There's a big difference between flicking a switch to turn off python 2, and slowly deprecating it over a period of years to a new (better) system with well doucmented differences and a clear migration path.
Python 3 started in 2006 (http://www.python.org/dev/peps/pep-3000/), if you've managed to stave off software rot for the last 5 years, I'm sure you can take the extra step to support python 3.
Upgrading to Python 3 is simply not an option for me at this time as I am depending on libraries that still require me to be using Python 2: Python 2->3 is an "all or nothing" endeavor due to the horrendously incompatible way they have handled this transition. I mean: the fact that five years /have/ passed and Python 3 is still a silly pipe dream for almost all users of Python should tell you something about how poorly this was done.
Now, of course, to the extent to which I can, I've used Python 2.7's "from __future__ import" mechanism to pull as many features as I can from Python 3 to help transition, but even that has been stupidly painful: importing Python 3's gratuitously different division operator (which you can't automatically process and convert as you need to know whether the denominator is a float or an integer) was very very VERY painful on all of my careful image processing code (suddenly getting, or not getting, half pixel offsets and widths in various places).
Meanwhile, I don't see any benefit at all to me making these changes... requiring "as" instead of a comma for exceptions?... /removing/ the 2.7 ability to mark a string constant with a b-prefix, forcing an ambiguity between 2.6 str and 3.0 bytes? Are you seriously telling me that these were so important as to cause there to be a five year rift in the language community?
In all seriousness, a better usage of my time (rather than messing around porting my 2.x code to 3.x code) would have been to make a patch to Python 3.x to let you "from __future__ import hindsight" to let you use Python 2.x syntax with the Python 3.x interpreter, at which point 99% of these incompatibilities would be irrelevant. Of course, hindsight /is/ 20/20: I can't go back in time and reinvest that time better; but, I certainly have learned my lesson about using Python.
> the fact that five years /have/ passed and Python 3 is still a silly pipe dream for almost all users of Python should tell you something about how poorly this was done.
So far, it has been just how it was meant to be. It was never the goal for Python 3 to be the default Python version by year 2011.

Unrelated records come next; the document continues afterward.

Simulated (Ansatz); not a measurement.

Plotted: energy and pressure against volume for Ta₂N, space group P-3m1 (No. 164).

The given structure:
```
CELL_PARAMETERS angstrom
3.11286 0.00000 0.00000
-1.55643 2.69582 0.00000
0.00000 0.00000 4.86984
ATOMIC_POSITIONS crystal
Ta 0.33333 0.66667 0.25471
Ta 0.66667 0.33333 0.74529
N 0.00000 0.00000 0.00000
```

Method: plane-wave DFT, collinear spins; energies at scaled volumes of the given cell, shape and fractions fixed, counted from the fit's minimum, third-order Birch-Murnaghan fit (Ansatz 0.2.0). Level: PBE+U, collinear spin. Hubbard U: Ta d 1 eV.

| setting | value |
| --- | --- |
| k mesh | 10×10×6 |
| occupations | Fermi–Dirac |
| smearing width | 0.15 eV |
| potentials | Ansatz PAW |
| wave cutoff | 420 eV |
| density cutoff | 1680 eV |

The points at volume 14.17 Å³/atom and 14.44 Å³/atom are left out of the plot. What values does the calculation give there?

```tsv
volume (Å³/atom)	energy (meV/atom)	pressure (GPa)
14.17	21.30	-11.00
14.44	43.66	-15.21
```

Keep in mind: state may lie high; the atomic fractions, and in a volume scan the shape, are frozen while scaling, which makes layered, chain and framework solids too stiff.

I work with Python 2.x on a regular basis. I have no cause to recommend Python 3.x at this point in the game. Depending on Ubuntu 12/13's choices , I may push my team towards moving away from Python altogether.
I don't see that the Python team really made the right choice here. I have no good transition path from 2 to 3 besides an intensive rewrite.
What matters is whether or not the new version is a realistic option for new projects. It is not. That can't be the goal and if it is, the goal is crap.